The statement must also set out how the directors have engaged with employees, how the directors have had regard to employee interests, and the effect of this, including on principal decisions taken by the company during the financial year.
All stakeholder relationships should be addressed. “The directors’ report must contain a new statement summarising how the directors have had regard to the need to foster the company’s business relationships with suppliers, customers and others, and the effect of this (including on the principal decisions taken by the company during the financial year),” the note warns.

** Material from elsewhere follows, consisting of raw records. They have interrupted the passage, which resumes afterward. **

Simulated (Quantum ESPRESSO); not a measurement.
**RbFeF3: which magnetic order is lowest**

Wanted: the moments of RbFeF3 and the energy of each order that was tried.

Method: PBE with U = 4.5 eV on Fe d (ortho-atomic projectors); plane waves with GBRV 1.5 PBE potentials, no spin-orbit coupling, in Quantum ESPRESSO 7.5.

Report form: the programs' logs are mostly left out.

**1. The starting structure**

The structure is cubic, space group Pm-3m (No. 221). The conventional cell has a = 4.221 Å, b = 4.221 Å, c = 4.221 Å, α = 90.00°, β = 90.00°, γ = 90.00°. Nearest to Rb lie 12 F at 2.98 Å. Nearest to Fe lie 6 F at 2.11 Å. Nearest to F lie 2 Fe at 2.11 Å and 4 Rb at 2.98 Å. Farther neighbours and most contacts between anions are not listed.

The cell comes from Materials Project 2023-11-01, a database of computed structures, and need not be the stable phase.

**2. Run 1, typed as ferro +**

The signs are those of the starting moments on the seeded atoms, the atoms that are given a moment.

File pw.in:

Company Secretaries Face Challenges For Board Reporting
It’s clear from the above view of director responsibilities that reporting on Section 172 will be challenging for a company secretary or general counsel.
A poll by the UK Institute for Chartered Secretaries and Administrators (ICSA) showed that a majority felt that successful reporting on these issues would be difficult.
“Respondents’ main concerns appear to be that the reporting requirements will become a mere compliance measure, with one stating: ‘There is a danger it will become a tick-box exercise with boiler plate wording to meet the requirements,’ and another: ‘This will most likely have a limited impact on improving stakeholder consideration as, after initial implementation, it will become a basic compliance exercise.”
Similarly, company secretaries felt that the biggest challenge to reporting is gathering data, while other respondents were concerned about “trying to understand how and when there may be reporting requirements which are legitimately required, while not jeopardising business activities prematurely or needlessly” and “engaging with shareholders does not always mean that companies will take more actions in their favour.”
What is the size and scale of the challenge that companies face in building a balanced board?
These are substantial challenges. ICSA suggests that meeting them involves hewing to the basic principles of this kind of reporting:
“The disclosure of a company’s business model and strategy remain the cornerstone of the strategic report. The business model should explain how a company generates and preserves value over the longer-term,” ICSA points out.
The increased emphasis on long-term value provides a common thread for this kind of reporting; company secretaries should keep in perspective when detailing engagement with stakeholders. It’s not a question of “we did this, that and the other thing” for them; the issue is how the board is integrating stakeholders into the decision-making process. If that is really happening, simply reporting on how that is taking place should fulfil the requirement.
To report in the perspective described above, talk about relationships and not about numbers. “Companies should also consider the key resources and relationships that support the generation and preservation of value. This will include tangible and intangible assets but may also include items that have not been recognised on the balance sheet,” ICSA suggests.